After High School: Life Skills That Matter for Adults With Disabilities in NJ
High school provides structure, routine, and built-in support for young adults with disabilities. When that ends — whether at 18 or 21 — families often wonder: what now? Which skills matter most for adult life, and how do we keep building them without a school system behind us? This guide covers the life skills that make the biggest difference and where to find support in New Jersey.
The Transition Gap
In New Jersey, students with IEPs can remain in school programs until age 21. After that, the structure disappears. There is no automatic next step. Families must actively seek out programs, services, and activities to fill the gap.
This transition period is stressful for families and disorienting for young adults who lose their daily routine overnight. The good news is that life skills can be built at any age — and the earlier families start planning, the smoother the transition feels.
For a deeper look at what happens after aging out of school services, see our page on disability services after age 21 in NJ.
Life Skills That Matter Most
Not every adult needs the same skills, but these categories come up again and again as families plan for adulthood:
Daily routines and self-care. Brushing teeth, getting dressed, preparing a simple meal, managing hygiene — these foundational skills support independence at every level. Even partial independence in self-care reduces stress for both the adult and their family.
Communication and self-advocacy. Being able to express needs, ask for help, and make choices matters enormously in adult settings. This includes learning to use a phone, ask a store employee a question, or tell someone “I need a break.”
Money basics. Recognizing coins and bills, understanding that things cost money, paying for a coffee, or managing a small budget builds real-world confidence. Perfection is not the goal — participation is.
Community navigation. Knowing how to behave in a store, follow simple directions to a familiar location, wait in line, or use a public restroom independently are skills that open up community access.
Social skills and friendship. Making conversation, taking turns, reading basic social cues, and maintaining friendships are skills that school environments support naturally. Without intentional practice, they can fade after graduation.
Safety awareness. Recognizing unsafe situations, knowing what to do if lost, understanding personal boundaries, and identifying trusted people are critical for adults who spend time in the community.
Where Life Skills Get Practiced After School
Life skills are not learned from a workbook. They are practiced in real settings, repeatedly, with support. After high school, adults with disabilities can build skills through:
Community programs. Programs that include cooking, outings, group projects, and social time create natural opportunities for skill practice in a supported environment.
Structured daily routines. A consistent weekly schedule — even two or three days — helps adults maintain the habits they learned in school and build new ones.
Family practice at home. Involving your adult family member in household tasks (setting the table, sorting laundry, watering plants) reinforces independence between program days.

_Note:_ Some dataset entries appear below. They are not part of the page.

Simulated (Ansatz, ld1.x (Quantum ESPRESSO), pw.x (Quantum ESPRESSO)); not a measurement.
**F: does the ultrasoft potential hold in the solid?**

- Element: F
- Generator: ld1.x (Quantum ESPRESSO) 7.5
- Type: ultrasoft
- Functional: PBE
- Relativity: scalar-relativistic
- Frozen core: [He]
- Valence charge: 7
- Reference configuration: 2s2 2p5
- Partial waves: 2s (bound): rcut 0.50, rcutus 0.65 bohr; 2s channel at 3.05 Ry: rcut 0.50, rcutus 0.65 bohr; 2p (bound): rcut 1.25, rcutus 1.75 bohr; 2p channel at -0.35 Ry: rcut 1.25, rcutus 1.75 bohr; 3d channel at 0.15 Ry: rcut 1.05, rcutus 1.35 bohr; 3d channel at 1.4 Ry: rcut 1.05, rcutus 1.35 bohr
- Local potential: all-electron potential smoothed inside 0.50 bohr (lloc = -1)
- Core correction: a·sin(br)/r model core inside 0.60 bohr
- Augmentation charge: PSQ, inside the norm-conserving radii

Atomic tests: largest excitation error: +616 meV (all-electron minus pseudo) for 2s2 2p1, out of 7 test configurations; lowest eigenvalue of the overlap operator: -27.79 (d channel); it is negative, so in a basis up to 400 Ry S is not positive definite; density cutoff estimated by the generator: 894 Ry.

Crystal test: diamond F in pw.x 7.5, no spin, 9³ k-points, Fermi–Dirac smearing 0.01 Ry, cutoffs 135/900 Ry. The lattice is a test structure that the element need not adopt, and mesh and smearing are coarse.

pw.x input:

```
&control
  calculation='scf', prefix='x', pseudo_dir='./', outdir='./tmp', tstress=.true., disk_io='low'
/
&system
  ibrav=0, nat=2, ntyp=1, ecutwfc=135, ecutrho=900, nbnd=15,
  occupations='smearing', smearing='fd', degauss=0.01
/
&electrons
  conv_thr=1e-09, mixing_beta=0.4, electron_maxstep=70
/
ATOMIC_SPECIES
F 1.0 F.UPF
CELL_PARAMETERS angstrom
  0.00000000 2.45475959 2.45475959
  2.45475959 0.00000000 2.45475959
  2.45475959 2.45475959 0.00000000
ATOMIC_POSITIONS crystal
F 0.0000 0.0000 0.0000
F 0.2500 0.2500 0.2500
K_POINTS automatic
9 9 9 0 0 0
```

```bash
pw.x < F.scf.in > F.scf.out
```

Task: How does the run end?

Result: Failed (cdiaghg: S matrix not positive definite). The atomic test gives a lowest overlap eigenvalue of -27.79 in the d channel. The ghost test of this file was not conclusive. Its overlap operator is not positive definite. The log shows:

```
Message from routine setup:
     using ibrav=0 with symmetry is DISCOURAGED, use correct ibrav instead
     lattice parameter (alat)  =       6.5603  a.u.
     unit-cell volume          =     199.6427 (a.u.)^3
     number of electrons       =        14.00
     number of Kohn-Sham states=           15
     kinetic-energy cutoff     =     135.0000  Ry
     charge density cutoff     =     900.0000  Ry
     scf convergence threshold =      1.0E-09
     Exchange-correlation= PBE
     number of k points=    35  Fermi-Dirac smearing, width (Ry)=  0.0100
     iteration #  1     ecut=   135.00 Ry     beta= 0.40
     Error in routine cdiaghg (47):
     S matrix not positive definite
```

Volunteer and work experiences. Even informal volunteer roles give adults a chance to follow instructions, complete tasks, and interact with people outside their immediate circle.
What a Typical Day Looks Like in a Program
At Lennon’s House in Rockaway, NJ, a sample day blends life-skills practice with recreation and community activities. Adults might prepare a snack together in the morning, head out for a community outing midday, and work on a creative project in the afternoon. The skills are embedded in the activity — not taught in isolation.
This approach works because it mirrors real life. You do not practice “grocery shopping skills” in a classroom. You go to the grocery store.
Planning Ahead: What Families Can Do Now
If your family member is still in school, start exploring options a year or two before graduation. Visit programs, connect with your support coordinator, and begin talking with your family member about what they enjoy and what they want their week to look like.
If your family member has already graduated and you feel behind, you are not. There is no deadline for building life skills. The right program and the right support can make a meaningful difference at any age.
The NJ DDD has resources for families in the transition period at nj.gov/humanservices/ddd. And our For Families page explains how Lennon’s House supports adults and young adults during and after this transition.
Frequently Asked Questions
What age do school services end in New Jersey?
Students with IEPs can remain in school programs through age 21. After that, school-based services end and families transition to adult services through DDD or other systems.
Is it too late to build life skills after age 21?
No. Adults continue learning throughout their lives. The right environment and consistent practice matter more than age.
How do I find life-skills programs in NJ?
Community programs, day programs, and some recreation departments offer life-skills-focused activities. Your support coordinator can also help identify local options. Lennon’s House in Rockaway can explain which life-skills-focused activities are currently part of its programming.
What should I prioritize first?
Start with skills that increase safety and daily comfort — self-care, communication, and basic safety awareness. Then build outward toward community skills and social confidence.
Can a community program replace school services?
Not exactly — school services include educational components that community programs do not replicate. But community programs provide structure, skill practice, and socialization that help fill the gap after graduation.